- Public-private partnerships (P3s) have expanded from physical infrastructure to social infrastructure.
- Successful P3s are highly structured.
- The litmus test for deals: a P3 advocate, enabling legislation, and previous partner experience in P3s.
How can governments better collaborate with private developers? As a real estate developer, what kinds of skills and strategies should you bring to P3? These were two of the primary questions addressed by a panel on public-private partnerships at the ULI Fall Meeting in Chicago.
“Governments have real estate assets, but they need some way to pay for development,” said moderator David Pennington, managing director of BMO Capital Markets in Chicago. Early P3s involving the U.S. Department of Defense were very specific, but expectations are now broader, he says, and public partners “need others to catalyze and help execute projects.”

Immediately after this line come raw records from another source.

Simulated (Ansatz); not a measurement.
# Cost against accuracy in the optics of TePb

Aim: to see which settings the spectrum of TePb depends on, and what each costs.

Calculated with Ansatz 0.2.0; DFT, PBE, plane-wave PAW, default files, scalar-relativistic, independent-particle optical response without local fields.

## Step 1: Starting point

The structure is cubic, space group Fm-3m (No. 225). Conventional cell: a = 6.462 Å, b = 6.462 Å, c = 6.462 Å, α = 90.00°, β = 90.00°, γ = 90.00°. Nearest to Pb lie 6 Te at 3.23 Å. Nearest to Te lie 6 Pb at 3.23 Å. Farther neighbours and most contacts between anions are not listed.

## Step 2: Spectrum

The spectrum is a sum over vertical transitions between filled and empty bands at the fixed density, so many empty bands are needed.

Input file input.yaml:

With an anticipated zeroing-out of capital funding in the future, the federal government “is looking for more innovative ways to generate capital and high-performing properties,” and is pursuing P3s for facility renovations and improvements, said Allison Azevedo, regional commissioner for the U.S. General Services Administration’s Great Lakes Region. The GSA owns and manages nearly 56 million square feet of space, including over 1,650 properties plus leases.
“We’re always looking at taxpayers, communities, and generating jobs,” said Azevedo. “P3 development takes advantage of private-sector networks, brand development, creativity, and relationships that can help public entities achieve the highest and best use of assets for the community.”
P3s have evolved from physical infrastructure–roads and bridges—to include social infrastructure. A Hawaiian school district used a P3 approach to generate site value and meet social needs, like building a community center along with redeveloping schools. For municipal and state projects especially, governments look for private sector partners to help pay for parking, housing, commercial, and other uses that can create income streams.
In smaller communities, said Azevedo, the federal government sometimes looks to transfer assets to be able to do a structure renovation in another community. She said GSA is interested in partnering on redeveloping outdated parking facilities, though security concerns, such as a high-security vehicle fleet, can limit the full potential of the property.
Fernando Rodriguez-Marin, legal counsel to DLA Piper LLP and based in New York, cautioned that private developers should consider pros and cons of constructing and maintaining an asset without owning the land. A government agency may give a private-developer partner an adjacent piece of land to develop for an office building, he said, but will want constraints on how the facility is built and operated.
Constraints for public properties include historic structures with limitations on development. The flip side, said Cooper: Some constraints for the public sector can create value for the private sector, such as providing historic preservation tax credits.
From the government perspective, Pennington said, projects need to be politically palatable to the public; real estate developers focus on assessment of risks as well as potential profits. He said most transactions have been classic design-build-operate agreements, with specific templates and requirements for bidding and financing. The traditional real estate development process is “a lot more amorphous and flexible,” he said. “P3 is very structured, though every P3 is different.” Few P3 closings fail, he said. “The very structured bids seem to work.”
Sinclair Cooper is co-president of the Public Private Partnership Division for the Hunt Companies, Inc, based in El Paso, Texas, which has engaged in nearly 50 P3s since 1966. In terms of skills and strategies required, he said, “it’s really no different than traditional real estate development. You have to be willing to understand what those partners want to do.”
Cooper said Hunt Companies’ litmus test involves four questions: Does a city or county have enabling legislation that allows a P3 transaction? Is there a state law enabling P3 transactions? Have the potential partners done deals before? Is there an advocate in the public sector—say a mayor or county commissioner—who’s a proponent of P3 delivery?
“The public sector side is getting more sophisticated, and will use this model for new assets and renovations,” said Pennington. He predicted continued P3 growth in the easiest projects, such as roads, some of which have income streams from tolls. State legislation allowing for P3s for social infrastructure now basically looks the same, but in the future, he said, “we’ll see opportunities for scaled versions, with every state creating their own.”
Kathleen McCormick, principal of Fountainhead Communications, LLC, in Boulder, Colorado, writes for Urban Land and other publications about design and the environment.